Mashboards: New Tools for Self-Service BI
There is an emerging type of dashboard product that enables power users to craft ad hoc dashboards for themselves and peers by piecing together elements from existing reports and external Web pages. I’m calling these “Mashboards” because they “mash” together existing charts and tables within a dashboard framework. Other potential terms are “Report Portal,” “Metrics Portal,” and “Dashmart.”
I see Mashboards as the dashboard equivalent of the ad hoc report, which has spearheaded the self-service BI movement in recent years. Vendors began delivering ad hoc reporting tools to ease the report backlog that afflicts most BI deployments and dampens sales of BI tools. Ad hoc reports rely on a semantic layer that enables power users to drag and drop predefined business objects onto a WYSIWYG reporting canvas to create a simple report.
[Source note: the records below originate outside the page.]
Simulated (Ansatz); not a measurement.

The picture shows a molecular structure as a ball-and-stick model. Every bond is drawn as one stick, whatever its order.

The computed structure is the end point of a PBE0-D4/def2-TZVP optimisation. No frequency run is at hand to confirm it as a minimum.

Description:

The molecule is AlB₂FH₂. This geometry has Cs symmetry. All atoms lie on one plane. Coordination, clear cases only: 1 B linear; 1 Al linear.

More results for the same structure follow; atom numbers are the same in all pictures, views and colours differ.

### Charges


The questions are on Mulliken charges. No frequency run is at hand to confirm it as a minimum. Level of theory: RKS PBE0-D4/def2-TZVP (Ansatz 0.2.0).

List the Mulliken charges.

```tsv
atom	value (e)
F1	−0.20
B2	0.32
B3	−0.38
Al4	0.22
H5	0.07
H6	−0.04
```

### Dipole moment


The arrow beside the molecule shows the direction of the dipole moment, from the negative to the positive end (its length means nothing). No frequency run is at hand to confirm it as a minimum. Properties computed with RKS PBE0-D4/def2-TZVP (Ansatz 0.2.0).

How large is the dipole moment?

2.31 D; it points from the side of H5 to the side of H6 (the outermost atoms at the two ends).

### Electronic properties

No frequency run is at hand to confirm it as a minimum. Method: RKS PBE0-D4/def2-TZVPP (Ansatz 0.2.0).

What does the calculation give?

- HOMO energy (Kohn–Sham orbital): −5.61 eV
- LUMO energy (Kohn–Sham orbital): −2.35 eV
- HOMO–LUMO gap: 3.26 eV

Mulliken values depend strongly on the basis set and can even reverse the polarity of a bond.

Likewise, Mashboards enable powers to select from predefined report “parts” (e.g., charts, tables, selectors) and drag and drop them onto a WYSIWYG dashboard canvas. Before you can create a Mashboard, IT developers need to create reports using the vendor’s standard report authoring environment. The “report parts” are often self-contained pieces of XML code--or gadgets--that are wired to display predefined sets of data or can be easily associated with data from a semantic layer. Power users can apply filters and selectors to the gadgets without coding.
Mashboards are a great way for organizations to augment enterprise or executive dashboards that are designed to deliver 60% to 80% of casual users’ information needs. The Mashboards can be used to address the other 20% to 40% of those needs on an ad hoc basis or deliver highly personalized dashboard for an executive or manager. (I should note that enterprise dashboards should also be personalizable as well.)
Dashmarts? However, there is a danger that Mashboards will end up becoming just another analytical silo. Their flexibility lends themselves to becoming a visual spreadmart, which is why I’m tempted to call them Dashmarts. However, Mashboards that require power users to source all data elements from existing reports and parts should minimize this to some degree.
All in all, Mashboards are a great additional to a BI portfolio. They provide a new type of ad hoc report that is more visual and easily consumed by casual users. And they are a clever way for vendors to extend the value of their existing reporting and analysis tools.